TORONTO (Jan. 12) — Less than six months from now looms one of the most–compelling dates in the modern history of the Toronto Maple Leafs. Or, so it appears. Whether July 1, 2023 becomes such a colossus will be determined in the ensuing half–decade. Right now, it is nearly impossible to provide an accurate forecast.
As most Leafs fans are aware, no–movement clauses (NMC) in the contracts of Auston Matthews and Mitch Marner come into effect on July 1 of this year. It will transfer contract control from the team to the player as Matthews and Marner approach unrestricted free agency toward their second National Hockey League pacts. For the Leafs, this is a monumental occasion. As it pertains to Matthews, July 1 coincides with the day he can first sign a contract extension with the Blue and White. If the two parties have agreed to remain together, the follow–up announcement will be a formality. What if, however, Matthews and the Maple Leafs are not on the same page approaching the start of July? The club would have roughly 2½ weeks from the end of the Stanley Cup playoffs in June to either close the gap… or (gulp!) trade Matthews before his no–movement clause becomes functional.
Chris Johnston wrote this in the Toronto Star last Sep. 15: “There simply isn’t a set of circumstances imaginable where either the player or team would benefit from having him play out the final year of his current deal in 2023–24.” In my view, Chris was half–right. The Maple Leafs absolutely must avoid such a circumstance, as Matthews would be eligible to walk for nothing after the ’23–24 season. But, what does Auston have to lose? From this perspective, only a career–threatening injury while playing out his option. Otherwise, No. 34 will be holding all the negotiating cards on July 1, 2024 as one of the most–attractive unrestricted free agents in the history of the sport.
Expect that all three California teams — Anaheim, Los Angeles and San Jose — would show abundant interest.
Also keep an eye on the markedly improved Seattle Kraken (more below).
Marner’s situation isn’t quite as urgent. Though he also must agree to any trade proposal after July 1 of this year, he cannot walk until the summer of 2025. Providing the Leafs, minimally, a guaranteed extra year of service. Additionally, Marner will be 28 when eligible for free agency; Matthews, only 25 and, physiologically, still approaching his prime. As the NHL’s most–recent 60–goal shooter, we can barely imagine the bidding war that might ensue between a handful of teams. So, Auston will be front–and–center amid the hockey club’s plans moving forward.

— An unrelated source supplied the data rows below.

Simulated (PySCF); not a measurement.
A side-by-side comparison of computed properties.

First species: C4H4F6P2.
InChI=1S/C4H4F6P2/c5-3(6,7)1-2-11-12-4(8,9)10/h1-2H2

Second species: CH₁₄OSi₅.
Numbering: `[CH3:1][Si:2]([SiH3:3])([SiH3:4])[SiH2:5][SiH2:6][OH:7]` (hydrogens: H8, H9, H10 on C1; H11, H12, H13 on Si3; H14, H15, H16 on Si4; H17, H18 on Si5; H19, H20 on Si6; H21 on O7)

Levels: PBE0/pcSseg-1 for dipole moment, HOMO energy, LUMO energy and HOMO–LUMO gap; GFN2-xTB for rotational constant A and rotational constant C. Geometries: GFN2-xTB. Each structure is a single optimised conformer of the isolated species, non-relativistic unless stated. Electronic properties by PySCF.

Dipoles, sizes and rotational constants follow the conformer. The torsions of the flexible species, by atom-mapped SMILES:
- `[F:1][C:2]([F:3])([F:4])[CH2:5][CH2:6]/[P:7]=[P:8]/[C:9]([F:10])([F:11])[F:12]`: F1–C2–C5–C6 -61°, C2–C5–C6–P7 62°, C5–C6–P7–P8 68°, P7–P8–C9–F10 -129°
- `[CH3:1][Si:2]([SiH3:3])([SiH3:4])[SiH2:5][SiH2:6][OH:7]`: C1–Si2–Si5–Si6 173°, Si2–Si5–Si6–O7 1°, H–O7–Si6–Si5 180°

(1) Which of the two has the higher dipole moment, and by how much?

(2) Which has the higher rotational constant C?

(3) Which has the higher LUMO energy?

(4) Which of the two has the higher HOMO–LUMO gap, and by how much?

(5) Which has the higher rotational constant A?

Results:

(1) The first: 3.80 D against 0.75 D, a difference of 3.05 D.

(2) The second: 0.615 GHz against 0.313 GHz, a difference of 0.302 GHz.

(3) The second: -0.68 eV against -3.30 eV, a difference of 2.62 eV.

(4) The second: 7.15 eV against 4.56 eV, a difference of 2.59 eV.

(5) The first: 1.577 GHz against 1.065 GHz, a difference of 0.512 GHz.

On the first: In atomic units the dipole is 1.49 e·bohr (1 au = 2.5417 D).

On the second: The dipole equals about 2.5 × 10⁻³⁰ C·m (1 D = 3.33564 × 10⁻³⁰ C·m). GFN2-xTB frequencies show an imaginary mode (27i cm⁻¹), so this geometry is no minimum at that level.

Other variables could come into play.
What if, for example, the Maple Leafs are eliminated, yet again, in the first round of the Stanley Cup playoffs this spring? Marking the seventh consecutive occasion with Matthews and Marner as the franchise cornerstones. It appears rather inconceivable, under that circumstance, for general manager Kyle Dubas to be offered a new contract by the team; he is working in the final year of his current pact. Would a new GM — an impartial executive with no ties to the current roster — simply open the vault for Matthews? Or, might he examine the dubious regularity of post–season failure and guide the club in a different direction? Were I a betting man, I’d choose Door No. 2.
Supposing the Leafs finally do advance beyond the opening round for the first time in 19 years, but fail to pose a Stanley Cup challenge. Would that be sufficient for Dubas to remain as GM, thereby keeping the expectation bar as low as possible? And, would it be enough reason for the Maple Leafs to secure No. 34 for the remainder of his fruitful NHL years, possibly setting up the team for continued playoff misadventure?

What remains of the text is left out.